What is AWS Auto Scaling? - AWS Auto Scaling

What is AWS Auto Scaling?

AWS Auto Scaling enables you to configure automatic scaling for the scalable resources that are part of your application in a matter of minutes. The AWS Auto Scaling console provides a single user interface to use the auto scaling features of multiple services in the AWS Cloud. You can configure automatic scaling for individual resources or for whole applications.

With AWS Auto Scaling, you configure and manage scaling for your resources through a scaling plan. The scaling plan uses dynamic scaling and predictive scaling to automatically scale your application's resources. This ensures that you add the required computing power to handle the load on your application and then remove it when it's no longer required. The scaling plan lets you choose scaling strategies to define how to optimize your resource utilization. You can optimize for availability, for cost, or a balance of both. Alternatively, you can create custom scaling strategies.
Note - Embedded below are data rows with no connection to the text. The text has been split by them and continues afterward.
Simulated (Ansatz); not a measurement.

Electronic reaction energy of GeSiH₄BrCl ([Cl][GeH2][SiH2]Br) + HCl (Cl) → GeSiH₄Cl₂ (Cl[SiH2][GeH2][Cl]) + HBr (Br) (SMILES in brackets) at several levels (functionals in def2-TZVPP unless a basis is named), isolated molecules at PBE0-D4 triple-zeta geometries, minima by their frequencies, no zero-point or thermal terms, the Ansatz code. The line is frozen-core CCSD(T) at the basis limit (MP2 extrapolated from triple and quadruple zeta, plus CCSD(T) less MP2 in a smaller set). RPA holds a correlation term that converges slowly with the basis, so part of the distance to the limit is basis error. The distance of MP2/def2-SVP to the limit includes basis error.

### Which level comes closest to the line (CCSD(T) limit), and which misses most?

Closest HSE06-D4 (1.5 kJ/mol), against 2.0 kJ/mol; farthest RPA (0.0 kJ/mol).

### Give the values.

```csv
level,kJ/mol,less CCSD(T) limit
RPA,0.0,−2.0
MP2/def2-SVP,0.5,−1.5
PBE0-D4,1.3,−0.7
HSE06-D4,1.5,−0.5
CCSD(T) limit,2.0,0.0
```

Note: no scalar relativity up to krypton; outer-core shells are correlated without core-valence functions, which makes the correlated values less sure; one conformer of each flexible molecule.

AWS Auto Scaling is useful for applications that experience daily or weekly variations in traffic flow, including the following:

  • Cyclical traffic such as high use of resources during regular business hours and low use of resources overnight

  • On and off workload patterns, such as batch processing, testing, or periodic analysis

  • Variable traffic patterns, such as marketing campaigns with periods of spiky growth

Features of AWS Auto Scaling

Use AWS Auto Scaling to automatically scale the following resources:

  • Amazon EC2 Auto Scaling groups: Launch or terminate EC2 instances in an Auto Scaling group.

  • Amazon EC2 Spot Fleet requests: Launch or terminate instances from a Spot Fleet request, or automatically replace instances that get interrupted for price or capacity reasons.

  • Amazon ECS: Adjust the ECS service desired count up or down in response to load variations.

  • Amazon DynamoDB: Enable a DynamoDB table or a global secondary index to increase or decrease its provisioned read and write capacity to handle increases in traffic without throttling.

  • Amazon Aurora: Dynamically adjust the number of Aurora read replicas provisioned for an Aurora DB cluster to handle changes in active connections or workload.

The scaling features currently available are dynamic scaling and predictive scaling.

Dynamic scaling creates target tracking scaling policies for the scalable resources in your application. This lets your scaling plan add and remove capacity for each resource as required to maintain resource utilization at the specified target value. The default scaling metrics provided are based on the most commonly used metrics used for automatic scaling.

How predictive scaling works:

  • Load forecasting: AWS Auto Scaling analyzes up to 14 days of history for a specified load metric and forecasts the future demand for the next two days. This data is available in one-hour intervals and updated daily.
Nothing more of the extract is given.